Lord Spicer
Main Page: Lord Spicer (Conservative - Life peer)Department Debates - View all Lord Spicer's debates with the Foreign, Commonwealth & Development Office
(9 years, 10 months ago)
Lords Chamber
To ask Her Majesty’s Government what is their most recent assessment of the position in Ukraine.
My Lords, we remain very concerned about the situation in eastern Ukraine. While the verbal ceasefire agreed on 9 December has led to a decrease in shelling and casualties, Russia continues to supply the separatists with weapons and personnel. We welcome recent diplomatic activity and we hope that the talks scheduled for mid-January in Astana will result in all parties fulfilling the commitments that they made in Minsk in September.
My Lords, is not the stark reality that so far diplomacy has failed, that economic sanctions have made Mr Putin more aggressive rather than less and that the West will have to be prepared to engage in a Cold War with Russia and to rearm accordingly?

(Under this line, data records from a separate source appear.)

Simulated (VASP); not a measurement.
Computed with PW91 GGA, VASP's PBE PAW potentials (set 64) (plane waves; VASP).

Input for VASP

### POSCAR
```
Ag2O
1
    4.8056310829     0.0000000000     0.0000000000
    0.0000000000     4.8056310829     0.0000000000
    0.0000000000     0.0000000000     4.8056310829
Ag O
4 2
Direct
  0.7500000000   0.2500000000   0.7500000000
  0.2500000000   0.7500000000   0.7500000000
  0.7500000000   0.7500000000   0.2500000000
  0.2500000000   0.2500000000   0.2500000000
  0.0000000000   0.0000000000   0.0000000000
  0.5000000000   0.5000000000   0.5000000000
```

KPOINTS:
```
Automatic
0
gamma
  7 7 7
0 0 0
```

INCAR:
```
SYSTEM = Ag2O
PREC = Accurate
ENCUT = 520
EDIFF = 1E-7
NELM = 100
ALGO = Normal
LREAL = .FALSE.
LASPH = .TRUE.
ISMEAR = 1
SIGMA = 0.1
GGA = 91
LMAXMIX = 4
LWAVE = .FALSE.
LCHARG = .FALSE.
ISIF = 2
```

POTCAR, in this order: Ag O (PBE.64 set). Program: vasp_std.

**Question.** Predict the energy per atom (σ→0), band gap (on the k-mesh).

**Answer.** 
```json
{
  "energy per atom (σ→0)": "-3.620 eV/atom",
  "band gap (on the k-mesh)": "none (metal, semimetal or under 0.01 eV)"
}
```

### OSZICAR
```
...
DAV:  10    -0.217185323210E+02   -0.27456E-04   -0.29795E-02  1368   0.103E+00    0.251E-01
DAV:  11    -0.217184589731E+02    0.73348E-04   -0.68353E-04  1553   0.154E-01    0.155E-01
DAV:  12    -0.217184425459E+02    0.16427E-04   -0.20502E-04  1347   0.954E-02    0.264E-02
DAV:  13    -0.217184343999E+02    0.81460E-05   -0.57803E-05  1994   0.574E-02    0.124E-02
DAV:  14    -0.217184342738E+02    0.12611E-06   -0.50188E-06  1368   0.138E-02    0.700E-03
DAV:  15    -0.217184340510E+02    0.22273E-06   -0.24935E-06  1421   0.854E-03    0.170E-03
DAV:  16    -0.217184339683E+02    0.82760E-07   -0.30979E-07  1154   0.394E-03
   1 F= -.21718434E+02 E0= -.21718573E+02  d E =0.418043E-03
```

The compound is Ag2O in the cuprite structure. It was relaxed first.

My Lords, I do not adopt my noble friend’s route to rearming and I am not as pessimistic. Perhaps that is because I am ever hopeful and because I am impressed by the level of diplomacy delivered through our Foreign and Commonwealth Office as well as through our colleagues throughout the European Union, the United Nations and the Commonwealth, all of whom have a common view. Yesterday the Prime Minister met Chancellor Angela Merkel and in his press release he made it clear that we continue to stand by Ukraine and that, although he and Chancellor Merkel regretted the fact that this was a second G7 summit without Russia,
“We both want to find a solution to this crisis ... Russia is rightly feeling the cost of its illegal actions … And … we’ll be discussing how we try and keep up the pressure”.